The Globe’s other finalist, the Spotlight Team’s “Debtor’s Hell” series (helmed by my Northeastern colleague Walter Robinson), didn’t win. Last week, though, it won the Society of Professional Journalists’ Public Service Award, itself a significant honor.

With the radio on

If you get a chance, check out Gregg Jackson and some guy named Paul, who are filling in for Todd Feinburg this morning on WRKO Radio (AM 680). They’ll only be on until noon — I caught their act while driving around Salem looking for a place to park.

I won’t attempt to describe what I heard except to say that I thought my radio might be pulling in a shortwave signal by mistake.

Science, religion and global warming

Boston Globe columnist Jeff Jacoby leans heavily on MIT scientist Richard Lindzen — and not for the first time — in arguing that global warming is nothing to worry about. Lindzen has a commentary in the current Newsweek suggesting that we should all calm down, a sentiment that Jacoby heartily endorses.

To their credit, Lindzen and Jacoby are too intellectually honest to assert something they know to be false. Neither is willing to deny that global warming is real, or that human activity is at least partly responsible. Indeed, this is how Lindzen opens his piece:

Judging from the media in recent months, the debate over global warming is now over. There has been a net warming of the earth over the last century and a half, and our greenhouse gas emissions are contributing at some level. Both of these statements are almost certainly true. What of it?

Both Lindzen and Jacoby go on to say that we should relax because global warming might be good for us. True, Lindzen does say that global warming might prove not to be as bad as current models predict. But his essential view is contained in this sentence: “A warmer climate could prove to be more beneficial than the one we have now.”

This is religion, not science — not far removed from Frosty Hardison, the guy who likes global warming because he believes it will hasten Jesus’ return to earth.

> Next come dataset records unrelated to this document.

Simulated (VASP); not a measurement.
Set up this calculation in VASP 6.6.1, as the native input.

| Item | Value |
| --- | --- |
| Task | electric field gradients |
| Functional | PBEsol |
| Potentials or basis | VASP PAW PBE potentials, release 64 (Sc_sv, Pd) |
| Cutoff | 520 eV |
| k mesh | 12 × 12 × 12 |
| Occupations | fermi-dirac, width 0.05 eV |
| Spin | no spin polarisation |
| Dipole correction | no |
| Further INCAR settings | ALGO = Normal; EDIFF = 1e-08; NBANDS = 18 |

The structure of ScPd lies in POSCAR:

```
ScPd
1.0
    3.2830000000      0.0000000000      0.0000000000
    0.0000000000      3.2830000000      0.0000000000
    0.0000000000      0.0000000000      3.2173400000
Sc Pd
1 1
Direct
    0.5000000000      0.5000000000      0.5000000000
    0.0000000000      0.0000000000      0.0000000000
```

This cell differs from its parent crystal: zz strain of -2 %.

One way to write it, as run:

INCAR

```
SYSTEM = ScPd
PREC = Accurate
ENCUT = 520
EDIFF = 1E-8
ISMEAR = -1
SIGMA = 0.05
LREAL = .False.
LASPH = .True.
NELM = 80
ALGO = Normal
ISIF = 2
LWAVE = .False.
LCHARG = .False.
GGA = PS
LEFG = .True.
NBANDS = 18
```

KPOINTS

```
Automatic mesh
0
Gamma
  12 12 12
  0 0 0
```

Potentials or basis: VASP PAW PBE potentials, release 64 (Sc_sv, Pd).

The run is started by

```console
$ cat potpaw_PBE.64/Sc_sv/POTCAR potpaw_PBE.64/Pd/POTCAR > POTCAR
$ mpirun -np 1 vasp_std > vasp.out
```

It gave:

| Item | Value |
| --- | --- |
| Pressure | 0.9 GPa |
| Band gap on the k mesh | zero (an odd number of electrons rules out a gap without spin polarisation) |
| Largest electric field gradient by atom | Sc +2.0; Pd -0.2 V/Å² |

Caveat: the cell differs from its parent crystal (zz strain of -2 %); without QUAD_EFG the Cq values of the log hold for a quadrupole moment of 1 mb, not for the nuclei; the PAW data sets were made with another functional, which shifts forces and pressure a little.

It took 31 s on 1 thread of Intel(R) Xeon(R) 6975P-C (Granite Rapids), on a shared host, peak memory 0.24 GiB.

Jacoby and other conservative commentators should be careful about invoking Lindzen. The fact is that Lindzen accepts the science of human-caused global warming. Thus we are under no more obligation to accept Lindzen’s value judgments than we are those of Frosty Hardison.

Globe bites Times Co.

Kudos to the Boston Globe this morning, which runs an op-ed piece blasting the New York Times Co. for outsourcing 45 Globe jobs to Bangalore, India.

The column, by Massachusetts AFL-CIO president Robert Haynes and journalist-turned-PR-consultant Jeremy Crockford, makes the point that the Times Co. is shipping jobs overseas just as the leaders of more-enlightened companies are beginning to realize that’s incompatible with quality customer service. They write:

If it doesn’t make sense for Comcast or Dell, it certainly doesn’t make sense for The Boston Globe. Bad business decisions have dogged the Globe over the last 10 years and helped push circulation and revenues steadily downward. It’s time the paper’s owners turned to their own business pages and followed the lead of more savvy corporate thinkers. It’s time to give local people back the jobs they are sending to Bangalore.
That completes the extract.